Note that adding $$\lambda \,g(x,y)$$ to our function shouldn’t change its value because at the constraints, g(x,y) by definition is equal to zero (we set it equal to zero earlier!). Therefore, this assumption is only valid at the boundary conditions!

Next, we need to find the partial derivatives of the “augmented function.” We can do this in Matlab:

function dLambda = dfunc(X)
% setting the partial derivative to have the same size as the function
dLambda = nan(size(X));

h = 1e-3; % this is a tiny step we are using.
for i=1:numel(X)
dX=zeros(size(X));
dX(i) = h;
dLambda(i) = (func(X+dX)-func(X-dX))/(2*h);
end
end


This is a numerical approximated approach to finding the derivatives. We construct a loop within the function that contains a very small step size. Matlab tries various solutions in increments of step size until it reaches a solution within acceptable error parameters. It is nice to have a computer to use instead of manually doing partial derivatives. We’ve been nesting smaller functions within the larger function; ensure that each of your functions are enclosed with end!

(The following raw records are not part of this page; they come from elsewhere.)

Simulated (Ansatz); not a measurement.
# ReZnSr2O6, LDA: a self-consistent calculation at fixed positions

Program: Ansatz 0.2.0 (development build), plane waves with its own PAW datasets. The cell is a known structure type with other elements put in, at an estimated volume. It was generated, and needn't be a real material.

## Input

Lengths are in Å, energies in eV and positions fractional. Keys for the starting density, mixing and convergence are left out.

From here, the function we already defined will equal zero at any extrema. We can use the following code to evaluate the zeroes in the partial derivatives.

X1 = fsolve(@dfunc,[1 1 0],optimset('display','off'))
% let's check the value of the function at this solution
fval1 = func(X1)
sprintf('%f',fval1)

Because there are two solutions to the function (both the minimum and maximum value), we can plot the point to ensure that we are getting the correct answer. Sprintf simply writes the data obtained as a string. Optimset creates or alters optimization “Options” structure where named parameters have specific values; here, x and y are 1 and 1 because of the boundary conditions. Note that other Matlab optimization functions could be used here, notably fmincon. For maximization with fmincon, simply set the function to be maximized to be negative and find the minimum!
plot3(X1(1),X1(2),fval1,'ro','markerfacecolor','b')

Plot3 again is used here because our plot is in 3D. If we obtain the minimum value, then the initial guess of the solver was at the minimum point. You may either set the starting “initial guess” of the solver to a specific point until the solution is at a maximum, or simply run the code multiple times until the point is at the maximum.

Add the final two lines to close the initial function and finish the solution:

'done'
end


X1 =

0.7071 0.7071 -0.7071

fval1 =

1.4142

ans =

1.414214

Let’s check our work to confirm that matlab has done it’s job correctly. If we have $${\cal L} (x,y \lambda ) = x+y + \lambda \left( x^2 + y^2 -2 \right) ,$$ we may now calculate the gradient of the Lagrangian function by taking partial derivatives of $${\cal L} (x,y ,\lambda )$$ with respect to x, y and λ.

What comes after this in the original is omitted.